I like the idea of emphasizing "regular economics" vs. Keynesian economics. The 1970s revolution that Lucas started was principally a drive to make macroeconomics regular, by using tools developed in other fields in economics to make sense out of macroeconomic problems. This was initially hard for Keynesians to swallow, but it did not take long for them to catch on, and by the 1980s they were doing the same thing.
Modern Keynesian coordination failure models (not so popular today) and New Keynesian models (very popular) are in fact regular economics - most of the time. Everything is explicit, you can see how it works, and you can quantify things, such as the effects of government policies. Then, we can go about evaluating these models. Why is this assumption there and not another one? Is this parameter measured correctly? How well do these models fit the data?

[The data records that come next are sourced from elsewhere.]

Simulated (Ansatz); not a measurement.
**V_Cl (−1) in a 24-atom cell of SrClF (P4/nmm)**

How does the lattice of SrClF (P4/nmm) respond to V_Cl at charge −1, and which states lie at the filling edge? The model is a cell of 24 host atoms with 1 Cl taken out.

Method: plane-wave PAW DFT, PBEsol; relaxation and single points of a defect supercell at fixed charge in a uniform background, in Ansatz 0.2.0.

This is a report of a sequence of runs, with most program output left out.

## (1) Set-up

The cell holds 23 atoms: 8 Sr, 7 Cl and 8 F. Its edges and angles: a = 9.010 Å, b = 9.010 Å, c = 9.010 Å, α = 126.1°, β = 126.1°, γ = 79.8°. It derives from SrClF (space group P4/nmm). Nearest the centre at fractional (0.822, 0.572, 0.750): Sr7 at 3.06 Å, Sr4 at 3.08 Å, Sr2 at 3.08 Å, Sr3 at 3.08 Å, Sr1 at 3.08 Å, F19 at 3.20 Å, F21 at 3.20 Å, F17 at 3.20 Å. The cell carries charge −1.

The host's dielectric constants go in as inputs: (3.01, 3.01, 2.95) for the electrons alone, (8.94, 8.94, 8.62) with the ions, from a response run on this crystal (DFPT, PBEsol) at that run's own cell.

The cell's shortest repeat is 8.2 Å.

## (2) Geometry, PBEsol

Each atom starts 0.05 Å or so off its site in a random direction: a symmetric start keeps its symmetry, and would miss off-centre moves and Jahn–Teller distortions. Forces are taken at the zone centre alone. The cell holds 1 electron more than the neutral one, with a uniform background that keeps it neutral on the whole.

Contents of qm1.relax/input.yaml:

Much blogosphere Keynesian economics is not regular economics, though. What is driving much of this are the misleading notions that come from some undergraduate textbook macro - the free lunches that Barro is complaining about. Arguments are typically couched in terms of "deficient aggregate demand," by which an irregular Keynesian means "output is below trend." Not all of the blogosphere is like this though. Paul Krugman, who often engages in irregular Keynesian economics, can on occasion be regular, in which case you can actually take it apart and see how it works.
Now, since Barro is regular, you can also take his arguments apart and see what makes them tick. For example, Barro states the following:
Ironically, the administration created one informative data point by dramatically raising unemployment insurance eligibility to 99 weeks in 2009—a much bigger expansion than in previous recessions. Interestingly, the fraction of the unemployed who are long term (more than 26 weeks) has jumped since 2009—to over 44% today, whereas the previous peak had been only 26% during the 1982-83 recession. This pattern suggests that the dramatically longer unemployment-insurance eligibility period adversely affected the labor market. All we need now to get reliable estimates are a hundred more of these experiments.We know that unemployment insurance (UI) has incentive effects. Any serious model of unemployment will deliver the result that an increase in UI benefits - working through a reduction in search effort by the unemployed, or a tendency of the unemployed to become more picky about the jobs they will accept - will imply a higher unemployment rate and longer average duration of unemployment spells. The key question is how large the effect is. We might also be interested in how the size of benefits matters relative to the duration of benefits, for example.
Barro is too careful to stick his neck out, but he certainly seems to be indicating that he thinks the effect could help in a significant way in explaining what we are observing in the data - i.e. he thinks the effect is large. He also indicates that we should have to see more data to sort this out, but I don't think that is true. We actually have a lot of cross-country data for countries with very different UI systems, for example, and some previous experience with the extension of benefits in the US. Indeed, I would be surprised if there were not many published papers that address the question directly. Anyone know?